Is this really how I want to spend the rest of my life?
For me, the answer was immediate. No. Way.
At first it felt like a crisis. Looking back, it was something else entirely. It was clarity.
I realised I'd been given something I hadn't expected: an opportunity to begin again. A gift.
So I went back to the thing I'd always loved most. Making things.
With a background in music, writing songs felt like the obvious place to start. But I knew myself well enough to understand that if I simply waited for inspiration, I'd never build any momentum.
So I set myself a project. Fifty original songs in fifty weeks.
Not fifty great songs. Not fifty polished songs. Just fifty finished songs.
The goal wasn't perfection. It was practice.
Every week I wrote, played every instrument, recorded, mixed and produced a new original song. Week after week. Some were better than others. Some I still love. Some I barely remember. And some, still make me cringe slightly.
That wasn't really the point. The point was to build a body of work.
Somewhere along the way something unexpected happened. I stopped worrying about whether I was talented enough and became interested in what happened when I simply kept showing up.
The songs taught me that creativity isn't a bolt of lightning. It's a habit.
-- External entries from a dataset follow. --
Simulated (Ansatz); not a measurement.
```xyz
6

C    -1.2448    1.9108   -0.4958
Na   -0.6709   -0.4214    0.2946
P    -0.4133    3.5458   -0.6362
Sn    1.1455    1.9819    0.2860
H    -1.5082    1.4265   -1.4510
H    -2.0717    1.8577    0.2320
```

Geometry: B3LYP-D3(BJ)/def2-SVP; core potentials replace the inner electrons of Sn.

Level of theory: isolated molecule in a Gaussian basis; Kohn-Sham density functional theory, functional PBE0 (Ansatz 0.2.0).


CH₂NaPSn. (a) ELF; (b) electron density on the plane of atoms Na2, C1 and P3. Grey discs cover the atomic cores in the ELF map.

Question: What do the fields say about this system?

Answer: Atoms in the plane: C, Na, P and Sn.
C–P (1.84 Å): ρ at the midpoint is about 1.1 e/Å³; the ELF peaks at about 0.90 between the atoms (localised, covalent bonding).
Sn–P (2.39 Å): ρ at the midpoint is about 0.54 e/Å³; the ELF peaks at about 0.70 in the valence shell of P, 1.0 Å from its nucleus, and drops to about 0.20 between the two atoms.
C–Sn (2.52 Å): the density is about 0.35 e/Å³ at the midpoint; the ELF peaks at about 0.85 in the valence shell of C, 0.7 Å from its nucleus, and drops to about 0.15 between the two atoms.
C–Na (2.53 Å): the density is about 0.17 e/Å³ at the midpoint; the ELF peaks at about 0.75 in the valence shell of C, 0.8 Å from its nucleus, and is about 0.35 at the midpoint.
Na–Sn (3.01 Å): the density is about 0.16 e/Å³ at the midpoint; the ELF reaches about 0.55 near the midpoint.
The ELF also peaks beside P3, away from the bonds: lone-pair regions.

They also revealed something I'd probably known for most of my life but had never really admitted to myself.
I'd always wanted to be an artist. Not necessarily a painter. Just an artist.
Someone whose life revolved around making things rather than performing them.
For years I'd earned a living as a musician, performing constantly. There are people who are extraordinary entertainers and I admire and respect them enormously.
But it wasn't me. It never was. Standing in front of people wasn't what interested me.
Making something that didn't exist yesterday did.
The songs quietly led me towards painting. Without them, I'm not convinced I would have picked up a brush with the same conviction.
They taught me to trust repetition. To stop chasing masterpieces and to accept that meaningful work usually emerges from the accumulation of ordinary days.
Today my studio looks very different from the room where I recorded those fifty songs. The instruments have been replaced by paint and canvas, but the process hasn't really changed.
I still turn up. Make things. I still don't know exactly where each piece is going when I begin and I still believe that building a body of work is infinitely more valuable than waiting for a masterpiece.
Looking back, I don't think that project was about music at all.
It was about giving myself permission. Permission to stop living creatively through other people's expectations. To make work that felt meaningful to me and permission to discover that the life I'd been searching for wasn't waiting somewhere else.
I simply hadn't allowed myself to live it.
Fifty songs didn't change my life.
They showed me the life I wanted to live.